Just days earlier, a chasidic man also walking alone in Brooklyn was confronted by a group of men, one of whom punched him in the face while another uttered anti-Semitic slurs.

In February, vandals smashed the front window of the Chabad of Bushwick Synagogue, scrawled anti-Semitic graffiti on a mailbox in Bay Ridge and placed a note on the billboard in front of the Jewish Children’s Museum in Crown Heights that read, “Hitler is Coming.”

“New York has become the capital of hate,” said former Assemblyman Dov Hikind. “Jews who are identifiably Jewish are being attacked because they are Jews. There is no other reason.”

He added that he had just spoken before a group of 120 Emunah women in Brooklyn about anti-Semitism because “this is what people are concerned about.” He cited a survey last month by the Jewish Electoral Institute in which 73 percent of Jews said they felt “less secure” than they did two years ago.

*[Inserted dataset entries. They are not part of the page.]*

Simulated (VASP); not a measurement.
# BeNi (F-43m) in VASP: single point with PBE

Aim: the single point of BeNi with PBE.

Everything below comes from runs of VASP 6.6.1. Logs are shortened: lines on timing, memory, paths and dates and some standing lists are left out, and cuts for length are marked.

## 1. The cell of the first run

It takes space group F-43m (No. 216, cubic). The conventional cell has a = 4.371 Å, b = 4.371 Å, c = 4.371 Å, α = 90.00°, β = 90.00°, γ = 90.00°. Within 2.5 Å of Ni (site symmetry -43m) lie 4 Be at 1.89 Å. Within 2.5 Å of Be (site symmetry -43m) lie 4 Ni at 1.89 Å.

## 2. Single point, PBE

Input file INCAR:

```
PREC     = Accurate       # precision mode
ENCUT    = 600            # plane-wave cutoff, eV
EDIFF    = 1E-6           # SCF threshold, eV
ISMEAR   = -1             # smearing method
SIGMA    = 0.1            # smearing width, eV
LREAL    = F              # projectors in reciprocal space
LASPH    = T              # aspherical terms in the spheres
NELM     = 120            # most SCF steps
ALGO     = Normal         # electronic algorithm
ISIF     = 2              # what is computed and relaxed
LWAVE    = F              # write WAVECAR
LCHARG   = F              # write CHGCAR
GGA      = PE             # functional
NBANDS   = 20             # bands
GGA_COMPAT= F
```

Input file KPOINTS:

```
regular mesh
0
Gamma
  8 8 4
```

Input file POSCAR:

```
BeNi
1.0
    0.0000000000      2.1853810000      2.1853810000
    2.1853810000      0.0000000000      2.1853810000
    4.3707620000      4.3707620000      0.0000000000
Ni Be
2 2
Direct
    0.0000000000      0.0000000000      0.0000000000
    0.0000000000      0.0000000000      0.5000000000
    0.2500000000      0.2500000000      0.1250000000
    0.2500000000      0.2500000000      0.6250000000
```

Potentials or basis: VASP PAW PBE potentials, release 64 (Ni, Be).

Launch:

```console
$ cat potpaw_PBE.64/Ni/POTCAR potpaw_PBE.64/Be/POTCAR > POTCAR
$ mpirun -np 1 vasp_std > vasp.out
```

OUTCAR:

At a time when crime is at record lows in the city, there has been a 90 percent spike in anti-Semitic hate crimes this year, accounting for about 60 percent of all hate crimes to date, according to the New York City Police Department. In response, Mayor Bill de Blasio has advanced the start of the Office for the Prevention of Hate Crimes, which had been slated to open in November.

Although no date has been named, a spokesman for the mayor said it will be this summer, and City Councilman Mark Levine (D-Manhattan) said it could be as early as next month.

“We are very excited to have passed legislation in January creating this office, which will serve as an umbrella coordinating office to bring together every agency in city government to fight hate crimes,” he told The Jewish Week.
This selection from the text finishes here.